Friday, Jul. 06, 1962

Fee-Vee

If pay television ever takes hold, the letters ABC, NBC and CBS may seem about as dated as OWI, CCC and SPQR.

Last week the nation's first full-scale experiment in pay TV got under way over station WHCT in Hartford, Conn. Fee-vee is potentially television at its best. In theory, the viewer pays a nominal sum for first-run movies, live Broadway plays, sports events, opera, ballet--all uninterrupted by commercials.

Because of an eleventh-hour scramble, last week's opening splash in Hartford went somewhat kerplunk. First program was the movie version of Sunrise at Campobello (viewing price: $1), which has already made the rounds of the country's movie theaters and is well along on its journey from Broadway's Palace to The Late Show. Other first-week films include One-Eyed Jacks, Splendor in the Grass and Breakfast at Tiffany's. But programming should improve. Hartford's pay viewers will get a chance to see Warner Brothers' still unreleased The Music Man; and next autumn they will watch the Bolshoi Ballet.

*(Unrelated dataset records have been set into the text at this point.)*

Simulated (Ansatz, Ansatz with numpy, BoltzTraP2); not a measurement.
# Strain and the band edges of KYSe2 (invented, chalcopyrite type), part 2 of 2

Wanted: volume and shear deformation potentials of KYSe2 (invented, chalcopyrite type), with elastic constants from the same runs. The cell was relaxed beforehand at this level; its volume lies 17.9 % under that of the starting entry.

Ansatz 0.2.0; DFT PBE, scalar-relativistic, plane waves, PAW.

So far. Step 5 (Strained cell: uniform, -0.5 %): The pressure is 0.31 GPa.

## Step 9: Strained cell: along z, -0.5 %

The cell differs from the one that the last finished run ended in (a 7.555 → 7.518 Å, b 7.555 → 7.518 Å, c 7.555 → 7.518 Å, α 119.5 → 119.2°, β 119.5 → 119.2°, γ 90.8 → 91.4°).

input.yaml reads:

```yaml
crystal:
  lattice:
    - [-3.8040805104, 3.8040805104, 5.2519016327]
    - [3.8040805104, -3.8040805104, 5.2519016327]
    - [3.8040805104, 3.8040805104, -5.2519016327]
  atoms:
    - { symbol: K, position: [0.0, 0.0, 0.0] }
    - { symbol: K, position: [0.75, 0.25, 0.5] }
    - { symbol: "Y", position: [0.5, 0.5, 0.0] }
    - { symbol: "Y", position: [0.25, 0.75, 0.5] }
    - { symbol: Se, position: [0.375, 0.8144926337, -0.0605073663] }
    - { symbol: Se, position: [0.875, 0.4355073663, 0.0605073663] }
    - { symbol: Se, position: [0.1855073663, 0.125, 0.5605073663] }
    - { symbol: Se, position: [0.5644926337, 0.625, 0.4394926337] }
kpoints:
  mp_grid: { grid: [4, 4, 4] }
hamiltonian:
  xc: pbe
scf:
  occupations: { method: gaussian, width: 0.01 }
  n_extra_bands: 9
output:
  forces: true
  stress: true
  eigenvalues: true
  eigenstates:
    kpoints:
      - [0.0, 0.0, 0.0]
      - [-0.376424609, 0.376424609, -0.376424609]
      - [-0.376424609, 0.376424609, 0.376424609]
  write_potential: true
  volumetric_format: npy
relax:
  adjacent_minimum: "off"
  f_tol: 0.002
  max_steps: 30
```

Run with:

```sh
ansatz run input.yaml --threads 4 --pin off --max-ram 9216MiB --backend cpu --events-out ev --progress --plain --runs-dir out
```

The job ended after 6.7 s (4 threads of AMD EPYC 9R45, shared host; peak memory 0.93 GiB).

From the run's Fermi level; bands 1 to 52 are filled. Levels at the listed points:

WHCT, which is owned and operated by RKO General, has 200 subscribers for its pay programs and hopes to expand to 5,000 in 1963. Each pays $10 to have a Decoder attached to his set. The pay programs are broadcast in scrambled signals, and the Decoder, which looks like a table radio, straightens them out. The subscribers pay 75-c- a week as a basic rental fee, plus an average of $1.25 for the programs they select. Costs are recorded on a tape in the Decoder. The viewer rips it off like a grocery bill and sends it in with his check.

WHCT plans to broadcast between 20 and 40 hours of pay programs each week, and the experiment will be closely watched by interested broadcasters and hopeful viewers all over the U.S. There is even something interesting for nonsubscribers in Hartford. If they happen to turn on the channel, they see an attractively patterned, cubist tessellation of arms, torsos, scattered heads and errant thighs. It might well have been borrowed from Manhattan's Museum of Modern Art.